Now, if you’ve never been to Coachella, you probably aren’t aware of how odd the teeming masses of people are. Columnist Albert Ching sees the positive in this, and I felt that, too—but when I again and again found myself surrounded by tens of thousands of people splayed out on blankets, going out of their minds on ecstasy, with glow sticks around their necks and LED lights strapped to the tips of their fingers, dancing HARD to rock bands I have only heard once in passing on KROQ, well, that’s a form of soul-sucking loneliness that’s hard to endure. That’s why all weekend for me had been a lead-up to see Wire.
I had seen the Buzzcocks live in recent years, and they were one of the best live bands I had EVER seen. And since Wire was even more agro and had even MORE of a snarl and was even MORE hip of a pivotal punk influence, I expected equal vivacity and icepick-to-the-heart bombast, with some Situationism and political-is-personal rage thrown in.
What I got instead was a gaggle of tired old men who seemed to go through the motions like pack animals, with only long-haired youngster Matt Simms on guitar to prod them into anything like the vivaciousness of “Three Girl Rhumba,” which they may or may not have played, since I was incapable of staying for the whole show.
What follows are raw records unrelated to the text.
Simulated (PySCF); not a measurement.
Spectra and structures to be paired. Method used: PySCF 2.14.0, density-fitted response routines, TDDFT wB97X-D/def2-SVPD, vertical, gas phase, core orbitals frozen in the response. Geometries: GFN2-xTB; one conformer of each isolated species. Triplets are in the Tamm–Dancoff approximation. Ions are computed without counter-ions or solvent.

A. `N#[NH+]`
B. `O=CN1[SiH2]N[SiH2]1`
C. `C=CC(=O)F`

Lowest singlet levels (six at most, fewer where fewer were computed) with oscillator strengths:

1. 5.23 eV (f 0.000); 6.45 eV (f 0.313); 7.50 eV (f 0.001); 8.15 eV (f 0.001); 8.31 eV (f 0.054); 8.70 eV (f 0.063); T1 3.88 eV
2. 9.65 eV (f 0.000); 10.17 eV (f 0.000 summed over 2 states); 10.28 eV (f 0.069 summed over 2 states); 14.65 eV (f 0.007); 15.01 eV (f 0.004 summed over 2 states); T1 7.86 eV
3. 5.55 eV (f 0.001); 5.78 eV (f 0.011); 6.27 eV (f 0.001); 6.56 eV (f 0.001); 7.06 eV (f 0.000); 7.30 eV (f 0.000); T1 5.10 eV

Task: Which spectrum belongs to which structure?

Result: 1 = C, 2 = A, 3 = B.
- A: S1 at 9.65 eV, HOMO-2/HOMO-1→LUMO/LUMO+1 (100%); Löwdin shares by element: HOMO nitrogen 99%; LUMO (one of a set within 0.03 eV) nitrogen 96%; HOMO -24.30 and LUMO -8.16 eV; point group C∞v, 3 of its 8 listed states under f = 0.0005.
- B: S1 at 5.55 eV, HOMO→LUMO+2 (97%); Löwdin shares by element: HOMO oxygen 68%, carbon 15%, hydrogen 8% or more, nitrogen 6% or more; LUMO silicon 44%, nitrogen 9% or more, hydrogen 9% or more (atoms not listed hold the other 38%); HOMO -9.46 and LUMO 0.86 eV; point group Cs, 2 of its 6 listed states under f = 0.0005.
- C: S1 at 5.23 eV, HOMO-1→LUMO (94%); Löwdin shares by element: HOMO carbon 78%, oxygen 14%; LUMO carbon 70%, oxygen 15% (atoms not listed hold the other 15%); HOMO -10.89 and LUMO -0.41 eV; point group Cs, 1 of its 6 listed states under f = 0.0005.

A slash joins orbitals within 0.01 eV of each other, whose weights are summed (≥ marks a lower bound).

Instead, I took a plate of delicious vegan thai noodles out in the direction of the Outdoor stage, where Big Audio Dynamite was playing. I am only roughly familiar with their oeuvre, and most of that is from hearing Big Audio Dynamite II as a kid, which wasn’t so good—basically Mick Jones sampling his old Clash material and writing songs about ravers that you couldn’t rave to. Well, fuck it, I should have been here instead of at Wire, because B.A.D. was G.O.O.D., even if I couldn’t really get close enough to see more than the big projection screens due to the dense throngs of folks captivated by this performance. I’ve gotta say, the Coachella video capturers were getting great angles, and the chemistry between Mick Jones and Don Letts was contagious even halfway down the polo field. Well played, old men.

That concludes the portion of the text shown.